TLZ (Abstract)

Z User's Workshop, Cambridge. J.P. Bowen and J.A. Hall (Eds.) |

Z is a formal specification language that describes a system by writing actions–essentially the same kinds of actions that appear in a TLA specification. It was developed by Mike Spivey and others at Oxford for specifying sequential programs. When someone develops a method for sequential programs, they usually think that it will also handle concurrent programs–perhaps by adding an extra feature or two. I had heard that this wasn’t true of the Z developers, and that they were smart enough to realize that Z did not handle concurrency. Moreover, Z is based on mathematics not programming languages, so it is a fairly nice language.

TLA assumes an underlying logic for writing actions. The next step was obvious: devise a language for specifying concurrent systems that extends Z with the operators of TLA. Equally obvious was the name of such a language: TLZ.

In the Spring of 1991, I visited Oxford and gave a talk on TLA, pointing out how naturally it could be combined with Z. The idea was as popular as bacon and eggs at Yeshiva University. Tony Hoare was at Oxford, and concurrency at Oxford meant CSP. The Z community was interested only in combining Z with CSP–which is about as natural as combining predicate logic with C++.
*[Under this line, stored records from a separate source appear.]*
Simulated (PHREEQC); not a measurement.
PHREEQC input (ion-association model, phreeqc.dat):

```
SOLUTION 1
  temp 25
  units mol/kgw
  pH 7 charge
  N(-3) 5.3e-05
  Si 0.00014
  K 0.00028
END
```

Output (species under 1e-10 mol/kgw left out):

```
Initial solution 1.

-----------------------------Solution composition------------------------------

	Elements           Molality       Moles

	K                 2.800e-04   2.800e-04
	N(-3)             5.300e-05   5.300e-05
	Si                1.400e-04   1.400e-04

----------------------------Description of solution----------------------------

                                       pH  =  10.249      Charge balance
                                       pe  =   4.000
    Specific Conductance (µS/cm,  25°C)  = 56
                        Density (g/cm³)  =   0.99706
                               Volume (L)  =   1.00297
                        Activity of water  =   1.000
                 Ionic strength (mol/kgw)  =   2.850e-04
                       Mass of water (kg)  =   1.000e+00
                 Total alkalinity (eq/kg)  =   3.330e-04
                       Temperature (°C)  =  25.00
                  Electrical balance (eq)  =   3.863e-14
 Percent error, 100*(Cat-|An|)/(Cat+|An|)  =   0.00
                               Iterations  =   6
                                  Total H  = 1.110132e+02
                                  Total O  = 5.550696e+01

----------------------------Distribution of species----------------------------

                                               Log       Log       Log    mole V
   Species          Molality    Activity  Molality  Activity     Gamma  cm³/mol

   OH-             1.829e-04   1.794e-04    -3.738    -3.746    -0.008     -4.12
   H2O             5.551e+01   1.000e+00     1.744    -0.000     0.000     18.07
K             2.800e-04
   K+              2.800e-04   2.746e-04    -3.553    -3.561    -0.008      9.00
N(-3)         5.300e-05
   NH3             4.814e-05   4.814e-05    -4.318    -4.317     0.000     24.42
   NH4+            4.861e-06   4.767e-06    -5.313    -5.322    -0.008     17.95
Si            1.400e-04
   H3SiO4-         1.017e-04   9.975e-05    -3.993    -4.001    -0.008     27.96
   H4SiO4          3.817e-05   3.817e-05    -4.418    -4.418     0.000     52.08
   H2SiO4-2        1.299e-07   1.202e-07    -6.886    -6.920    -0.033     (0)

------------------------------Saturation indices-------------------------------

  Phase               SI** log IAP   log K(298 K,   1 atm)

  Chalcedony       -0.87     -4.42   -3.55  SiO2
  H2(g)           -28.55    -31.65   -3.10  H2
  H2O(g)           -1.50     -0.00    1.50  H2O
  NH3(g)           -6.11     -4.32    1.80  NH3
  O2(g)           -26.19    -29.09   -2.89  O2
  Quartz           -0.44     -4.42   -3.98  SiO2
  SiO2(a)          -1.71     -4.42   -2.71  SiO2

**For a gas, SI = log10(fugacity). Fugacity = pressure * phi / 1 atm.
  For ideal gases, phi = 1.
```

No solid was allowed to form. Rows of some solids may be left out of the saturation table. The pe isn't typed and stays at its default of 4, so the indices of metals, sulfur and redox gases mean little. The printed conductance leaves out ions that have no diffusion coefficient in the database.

A couple of years later, I was invited to give a talk at the Z User’s Meeting. I dusted off the TLZ idea and presented it at the meeting. Again, I encountered a resounding lack of interest.

Had TLA been adopted by the Z community, it might have become a lot more popular. On the other hand, not being attached to Z meant that I didn’t have to live with Z’s drawbacks and was free to design a more elegant language for specifying actions. The result was TLA+, described in [127].